Stagflation
Synopsis
Up until the 1960s and 1970s, mainstream economic thinking was that inflation and unemployment were inversely related. That was until many countries began experiencing periods of both high unemployment and high inflation.
Here we provide some background to the theories of stagflation as well as its possible causes.
Prices and Inflation
People tend to describe inflation as a general rise in prices, but inflation has historically meant an increase of the money supply, with the seemingly inevitable consequence of a rise in prices. To avoid confusion the terms “monetary inflation” and “price inflation” are often used to avoid confusion between the two.
Alternately, deflation is used to describe when prices fall, or when the money supply decreases.
Inflation and Unemployment
In 1958, economist William Phillips noticed that in times when unemployment was high, wages tended to stabilize or even fall. Likewise, when unemployment was low, wages rose. Although these patterns had been spotted before, this inverse relationship was illustrated by what would become known as the Phillips Curve.
Although it was only a trivial conclusion, the link between unemployment and inflation became central in mainstream economics and is still in use, albeit in a more complex form.
The Phillips Curve
In describing the Phillips Curve, the website Investopedia writes :
“…any fiscal stimulus would increase aggregate demand and initiate the following effects. Labor demand increases, the pool of unemployed workers subsequently decreases, and companies increase wages to compete and attract a smaller talent pool. The corporate cost of wages increases, and companies pass along those costs to consumers in the form of price increases.”
The theory led many economists and politicians to focus on interest rate targets and using fiscal and monetary policies to expand and contract the money supply when required.
What is Stagflation?
During the 1960s, the UK faced a period in which prices and wages were going up yet output was going down. On 17th November 1965, Shadow Chancellor Ian Macleod said:
“I can find no period—and I have checked this all the way back, with the possible exception of 1952—when in 13 years there was a year when the gap was so wide between what we should be doing, and we were in fact doing.
We now have the worst of both worlds —not just inflation on the one side or stagnation on the other, but both of them together. We have a sort of "stagflation" situation and history in modern terms is indeed being made.

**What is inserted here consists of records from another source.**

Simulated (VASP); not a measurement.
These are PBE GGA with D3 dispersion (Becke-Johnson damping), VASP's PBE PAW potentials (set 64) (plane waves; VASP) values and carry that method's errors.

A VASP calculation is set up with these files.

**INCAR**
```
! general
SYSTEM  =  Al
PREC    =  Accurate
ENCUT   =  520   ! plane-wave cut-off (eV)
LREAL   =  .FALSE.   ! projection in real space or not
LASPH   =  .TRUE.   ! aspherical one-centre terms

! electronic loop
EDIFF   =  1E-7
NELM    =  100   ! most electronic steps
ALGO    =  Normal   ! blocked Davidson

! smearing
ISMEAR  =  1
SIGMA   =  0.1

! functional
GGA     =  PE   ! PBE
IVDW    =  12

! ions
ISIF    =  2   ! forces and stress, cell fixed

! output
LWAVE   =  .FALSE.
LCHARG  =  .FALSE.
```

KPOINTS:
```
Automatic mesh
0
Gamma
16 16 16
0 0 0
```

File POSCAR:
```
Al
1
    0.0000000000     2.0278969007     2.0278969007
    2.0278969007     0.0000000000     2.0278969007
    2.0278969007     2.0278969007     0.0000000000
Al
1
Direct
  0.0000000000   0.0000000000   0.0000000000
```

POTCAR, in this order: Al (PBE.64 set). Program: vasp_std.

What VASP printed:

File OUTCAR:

…As I say, production has fallen by 1 per cent. or ½per cent. while incomes have gone up, perhaps, by 8 per cent. This can result only in two things happening in the months ahead; either a considerable increase in our import bill to meet the increased consumer expenditure or a very real rise in our prices. But what the First Secretary is trying to do is to conceal the rises that are likely to take place.”
The term made another appearance during the 1970s after the “Nixon shock” of wage and price controls, and the abandonment of the Bretton Woods Agreement, led to the 1973-1975 recession. This recession also saw high levels of inflation and unemployment.
Explanations for Stagflation
One of the most popular views on stagflation comes from Edmund Phelps and Milton Friedman (both Nobel Memorial laureates), who challenged the idea that there was any long term trade off between unemployment and inflation.
Phelps and Friedman argued that newly created money enters the economy and everyone has more money. This increases demand for goods and services as people spend more, which drives up prices. Demand for workers begins to increase and unemployment decreases. People gradually become aware that the original increase in money which drove their spending was temporary and they expect price inflation to increase, so they start to spend less. This weakening demand slows down production while unemployment goes up. We end up with high inflation and high unemployment.
In his article Did Phelps Really Explain Inflation?, Austrian economist Frank Shostak takes a number of issues with the Phelps-Friedman view. Firstly, the idea that money, created out of thin air, gives each individual now has more money, is false. Rather than being dispersed equally, some receive money first while others receive it later. Therefore, the first recipients are the beneficiaries of the new money, allowing them to purchase more goods at the expense of the late recipients. This is sometimes known as the “Cantillon Effect”.
Money created “out of thin air”, as Shostak writes, undermines real economic growth. Stagflation is another consequence of a loose monetary policy, to which both Shostak and Phelps-Friedman agree. Shostak asserts however that the result of monetary inflation “weakens the pace of economic growth and at the same time raises the rate of increase of the prices of goods and services.
Conclusion
The earlier links between inflation and unemployment, were in no doubt, an interesting discovery. However, correlation is not causation, as can be seen in the examples of the UK in 1960s and the US in 1970s. Phillips made a valuable contribution to the economic field with his work, however the conclusions drawn by others, after the fact have had disastrous results for currencies and markets.
As we come to the end of 2021, inflation in the UK is set to hit 4% as the Bank of England looks to increase their base rate from 0.1% to 0.25%, with more possible hikes to follow. Labour, energy costs and supply chain issues are still causing problems for producers. Maybe this has something more to do with the billions the UK government has thrown into the economy in the past 18 months, rather than an unreliable link between inflation and unemployment.